On June 20, 2013, at 11:15 p.m. EDT, the sun shot out a solar flare (left side), which was followed by an eruption of solar material shooting through the sun's atmosphere.
On June 20, 2013, at 11:15 p.m. EDT, the sun shot out a solar flare (left side), which was followed by an eruption of solar material shooting through the sun's atmosphere.
(Image: © NASA Goddard)

The sun constantly bombards Earth with wispy belches of plasma called solar wind. Normally, the planet's magnetic shield soaks up the brunt of these electric particles, producing stunning auroras as they surge toward Earth's magnetic poles. But every so often, there comes a solar sneeze powerful enough to body-slam our atmosphere. 
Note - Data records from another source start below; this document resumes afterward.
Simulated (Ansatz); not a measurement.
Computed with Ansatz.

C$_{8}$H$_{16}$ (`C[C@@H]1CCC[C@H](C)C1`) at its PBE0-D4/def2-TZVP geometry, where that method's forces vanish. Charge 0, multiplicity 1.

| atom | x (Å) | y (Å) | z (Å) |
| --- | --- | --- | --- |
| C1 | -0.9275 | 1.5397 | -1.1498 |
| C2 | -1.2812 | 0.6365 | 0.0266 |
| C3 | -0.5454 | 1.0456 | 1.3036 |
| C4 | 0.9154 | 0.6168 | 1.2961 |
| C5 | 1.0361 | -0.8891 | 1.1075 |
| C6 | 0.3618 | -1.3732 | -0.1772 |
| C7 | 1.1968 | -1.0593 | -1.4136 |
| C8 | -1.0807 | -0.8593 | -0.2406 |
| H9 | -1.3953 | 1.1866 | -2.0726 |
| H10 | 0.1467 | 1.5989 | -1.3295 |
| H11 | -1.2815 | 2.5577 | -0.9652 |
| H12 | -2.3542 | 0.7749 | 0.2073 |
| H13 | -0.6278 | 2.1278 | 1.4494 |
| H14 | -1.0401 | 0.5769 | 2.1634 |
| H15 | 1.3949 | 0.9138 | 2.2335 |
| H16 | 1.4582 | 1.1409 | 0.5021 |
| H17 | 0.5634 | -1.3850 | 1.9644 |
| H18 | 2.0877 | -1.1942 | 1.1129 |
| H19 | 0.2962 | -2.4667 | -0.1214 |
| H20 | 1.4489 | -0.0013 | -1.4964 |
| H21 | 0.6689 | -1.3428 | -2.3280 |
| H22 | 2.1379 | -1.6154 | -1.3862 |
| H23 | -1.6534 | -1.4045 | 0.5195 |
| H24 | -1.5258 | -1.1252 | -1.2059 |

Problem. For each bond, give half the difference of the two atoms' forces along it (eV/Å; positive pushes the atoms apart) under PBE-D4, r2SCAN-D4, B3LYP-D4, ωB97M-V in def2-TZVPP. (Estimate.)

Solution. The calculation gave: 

These severe space weather events — known as solar storms — compress Earth's magnetic shield, releasing enough power to blind satellites, disrupt radio signals and plunge entire cities into electrical blackouts. According to a study published Jan. 22 in the journal Geophysical Research Letters, they may be much more common than previously thought.

In the new study, researchers analyzed a catalog of Earth's magnetic field changes going back to 1868; years that showed the strongest spikes in geomagnetic activity coincided with the most severe solar storms. They found that severe storms (those capable of disrupting some satellites and communications systems) occurred in 42 of the last 150 years, while the most extreme storms — "great" superstorms, which cause significant damage and disruption — occurred in six of those years, or once every 25 years.

Related: How a 1967 solar storm nearly led to nuclear war

"Our research shows that a super-storm can happen more often than we thought," study co-author Richard Horne, a space weather researcher at the British Antarctic Survey, said in a statement. "Don't be misled by the stats. It can happen any time. We simply don't know when."

Attack of the sun

For the new study, the researchers consulted the world's oldest continuous geomagnetic index, known as the aa index. 

Since 1868, the index has recorded changes in Earth's magnetic field as observed by two research stations on opposite sides of the planet, one in Australia and the other in the U.K. Every 3 hours, ground-based sensors at each station record local changes in magnetic field activity; after combining the daily averages from each station, scientists get a general picture of magnetic field activity across the entire planet.

Because the study authors were concerned only with the most extreme solar events over the last 150 years, they focused on the top 5% of geomagnetic spikes recorded each year. With this data, the authors ranked the top 10 years with the most severe geomagnetic activity from 1868 to present day. Those years, from most to least active, were 1921, 1938, 2003, 1946, 1989, 1882, 1941, 1909, 1960 and 1958.

Unsurprisingly, most of those years were associated with powerful geomagnetic storms. 

"The earliest ones would have been reported in terms of auroras ('northern lights') at low latitudes, and disruptions to telegraph communications," lead study author Sandra Chapman, an astrophysics professor at the University of Warwick in England, told Live Science in an email. "As aviation and radio came into widespread use, reports centered on disruptions to those."

A geomagnetic storm in May of 1921, for example, caused widespread radio and telegraph outages across the world, resulting in at least one telegraph operator's instrument bursting into flames and setting his office on fire, according to a report published in 2001 in the Journal of Atmospheric and Solar-Terrestrial Physics. The northern and southern auroras (which intensify during solar storms) were also visible at far lower latitudes than usual, with one observatory claiming to detect the southern lights from the island of Samoa, just 13 degrees south of the geomagnetic equator.

More recent solar storms, such as a massive flare that swept over Earth on Halloween 2003, disrupted communications satellites and caused other spacecraft to tumble out of control. In March 1989, a gargantuan solar storm plunged the entire province of Quebec, Canada, into darkness and left millions of people without power for 12 hours.

Earth hasn't been hit with a solar super-storm in nearly two decades (though a large, potentially damaging solar ejection passed by us in 2012). Since then, our world has become more networked and satellite-dependent; the precise impacts the next superstorm will have on our society aren't well understood, Chapman said. Studies like this can help scientists predict the likelihood that a powerful space storm might hit Earth in a given year, which could lead to better preparedness, she added. 

Powerful solar ejections occur more frequently when there are a lot of sunspots on the sun's surface. Sunspot activity tends to peak approximately every 11 years, during a period called the solar maximum. The last solar maximum occurred in 2014.

Originally published on Live Science.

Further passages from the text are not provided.